Kumar Paudel is a conservation scholar-practitioner from Nepal with an MPhil in Conservation Leadership from the University of Cambridge. He is the Founder and Director of Greenhood Nepal, a science-driven conservation nonprofit working on the protection of Nepal’s threatened but neglected wildlife species. His work primarily involves interdisciplinary conservation covering law enforcement, wildlife trade, community conservation, and policy. He also utilizes creative mediums like folk songs and children’s storybooks to simplify conservation science for the public. He has successfully filed and won a landmark wildlife conservation petition in Nepal’s highest court and continues to pursue research-based court actions to inform laws and policies.

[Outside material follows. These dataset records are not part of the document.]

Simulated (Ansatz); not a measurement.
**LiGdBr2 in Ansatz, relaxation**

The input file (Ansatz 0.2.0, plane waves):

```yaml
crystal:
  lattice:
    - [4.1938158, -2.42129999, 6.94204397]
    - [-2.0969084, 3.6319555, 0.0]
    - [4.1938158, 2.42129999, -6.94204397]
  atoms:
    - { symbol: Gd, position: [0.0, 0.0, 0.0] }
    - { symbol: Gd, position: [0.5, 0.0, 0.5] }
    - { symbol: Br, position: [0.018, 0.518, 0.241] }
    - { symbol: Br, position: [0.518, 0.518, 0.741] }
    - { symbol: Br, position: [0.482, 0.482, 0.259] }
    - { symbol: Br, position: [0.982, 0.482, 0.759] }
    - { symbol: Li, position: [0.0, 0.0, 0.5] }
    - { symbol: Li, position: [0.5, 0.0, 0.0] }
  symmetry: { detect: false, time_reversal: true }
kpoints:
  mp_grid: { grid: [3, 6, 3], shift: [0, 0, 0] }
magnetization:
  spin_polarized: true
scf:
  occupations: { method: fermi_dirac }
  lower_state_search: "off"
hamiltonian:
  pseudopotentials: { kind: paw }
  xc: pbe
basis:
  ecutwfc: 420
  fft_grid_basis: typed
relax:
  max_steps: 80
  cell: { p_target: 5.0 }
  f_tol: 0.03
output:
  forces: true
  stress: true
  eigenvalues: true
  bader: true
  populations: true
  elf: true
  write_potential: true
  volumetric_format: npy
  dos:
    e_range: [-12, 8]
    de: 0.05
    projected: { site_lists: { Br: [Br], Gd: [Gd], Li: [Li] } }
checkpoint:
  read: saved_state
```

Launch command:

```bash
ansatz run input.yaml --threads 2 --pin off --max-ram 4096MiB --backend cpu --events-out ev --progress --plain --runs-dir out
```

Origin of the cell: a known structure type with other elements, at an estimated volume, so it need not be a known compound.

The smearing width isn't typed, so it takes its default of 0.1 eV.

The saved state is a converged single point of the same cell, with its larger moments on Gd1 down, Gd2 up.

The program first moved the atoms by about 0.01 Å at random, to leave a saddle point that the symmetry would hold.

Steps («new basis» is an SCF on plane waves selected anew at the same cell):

Growing up with the timid creatures on his millet farm in remote Nepal, Paudel developed an early fascination with pangolins. Seeing them brutally poached for meat and trade along the Nepal-China border compelled him to pursue a career in wildlife conservation and curbing illegal wildlife trade. He initiated the Pangolin Roundtable in 2015 to scale up pangolin conservation efforts in Nepal by gathering diverse stakeholders from the government and civil society to discuss challenges and solutions. It has since become the annual flagship program for World Pangolin Day in Nepal. In an effort to curb rampant poaching, he undertook novel research to understand motivations for poaching by interviewing wildlife prisoners across the country, which has greatly informed his impactful conservation awareness and community engagement programs. He is currently leading several research and conservation projects on pangolin conservation in Nepal and South Asia.
He was a Biodiversity Fellow at the University of Oxford and a Research Affiliate at Lancaster University. Currently, he is Co-Chair for South Asia for the IUCN SSC Pangolin Specialist Group and a National Geographic Explorer investigating strategies to safeguard pangolin habitats. He was also recognized as a Pangolin Champion in 2021, awarded by Save Pangolins.